Compute Visual Profiler # runs Compute Visual Profiler on CUDA

I hope this is the right forum for my question. Otherwise, please accept my apology and let me know the right forum for this to go to.

I am using Compute Visual Profiler to under my CUDA program’s performance. It seems the application launched within the profiler will always run 14 or 15 times before the profiler results are generated. Is there a way to control/customize how much times my application run? Is running an application 14/15 times designed for generating an averaged profile and avoiding noise?

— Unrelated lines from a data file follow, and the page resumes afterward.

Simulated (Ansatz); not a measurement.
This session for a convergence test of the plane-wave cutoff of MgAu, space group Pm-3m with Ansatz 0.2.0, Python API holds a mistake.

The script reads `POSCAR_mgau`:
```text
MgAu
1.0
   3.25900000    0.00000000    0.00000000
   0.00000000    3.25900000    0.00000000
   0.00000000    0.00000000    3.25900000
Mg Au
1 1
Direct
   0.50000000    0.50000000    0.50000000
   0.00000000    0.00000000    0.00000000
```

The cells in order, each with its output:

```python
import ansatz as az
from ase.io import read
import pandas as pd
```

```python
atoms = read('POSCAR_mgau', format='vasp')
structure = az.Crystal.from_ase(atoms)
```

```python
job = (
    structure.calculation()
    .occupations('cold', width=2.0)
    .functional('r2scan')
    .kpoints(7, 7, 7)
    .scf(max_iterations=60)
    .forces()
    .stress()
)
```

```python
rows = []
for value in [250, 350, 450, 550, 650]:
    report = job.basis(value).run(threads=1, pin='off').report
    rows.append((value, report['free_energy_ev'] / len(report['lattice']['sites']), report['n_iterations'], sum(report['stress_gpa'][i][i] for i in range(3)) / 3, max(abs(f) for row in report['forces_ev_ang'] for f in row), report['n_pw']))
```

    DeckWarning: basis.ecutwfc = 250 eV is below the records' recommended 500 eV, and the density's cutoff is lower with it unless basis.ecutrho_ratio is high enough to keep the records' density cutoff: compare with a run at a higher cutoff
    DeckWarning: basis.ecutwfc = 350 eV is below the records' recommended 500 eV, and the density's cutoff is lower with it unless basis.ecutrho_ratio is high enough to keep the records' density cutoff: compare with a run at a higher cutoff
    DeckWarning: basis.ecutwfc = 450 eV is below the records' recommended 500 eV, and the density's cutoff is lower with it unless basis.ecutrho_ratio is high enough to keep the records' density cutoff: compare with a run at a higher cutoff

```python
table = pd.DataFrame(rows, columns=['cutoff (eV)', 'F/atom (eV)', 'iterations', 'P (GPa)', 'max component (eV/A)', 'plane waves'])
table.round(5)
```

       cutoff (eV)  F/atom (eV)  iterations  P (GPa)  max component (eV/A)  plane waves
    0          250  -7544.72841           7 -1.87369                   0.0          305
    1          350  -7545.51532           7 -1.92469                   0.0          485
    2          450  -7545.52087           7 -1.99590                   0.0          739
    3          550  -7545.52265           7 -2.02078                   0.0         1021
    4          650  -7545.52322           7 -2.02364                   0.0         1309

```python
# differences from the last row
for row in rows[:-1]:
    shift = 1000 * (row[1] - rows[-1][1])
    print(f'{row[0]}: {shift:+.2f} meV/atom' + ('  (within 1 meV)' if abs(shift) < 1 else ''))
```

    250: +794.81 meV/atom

Secondly, the application has been developed on Linux and has embedded debug information into the build. Can Visual Profiler trace where the CUDA kernel/methods are called? For instance, how can I find out which line in the source code is calling “memcopyDtoH” or “memcpyHtoD” which is actually a further abstraction of cudaMemcpy() depending on the source and the destination pointers? Some cuda API’s, e.g. “cudaThreadSynchronize()”, “cudaBindTexture()”, “cudaGetLastError()”, are not reported despite I have turned on “CUDA API trace” and all the possible “Profiler Counters”.

Thanks a lot.

To get only one run at a time, select the minimum number of Profile counters, usually the one with instruction and time.

Looking at the report generated under analyse, you will find a lot of information on the running of the program.

Thank you very much.

This is very much a trial-and-error approach. Are there documents showing which counters/events are conflict with each other?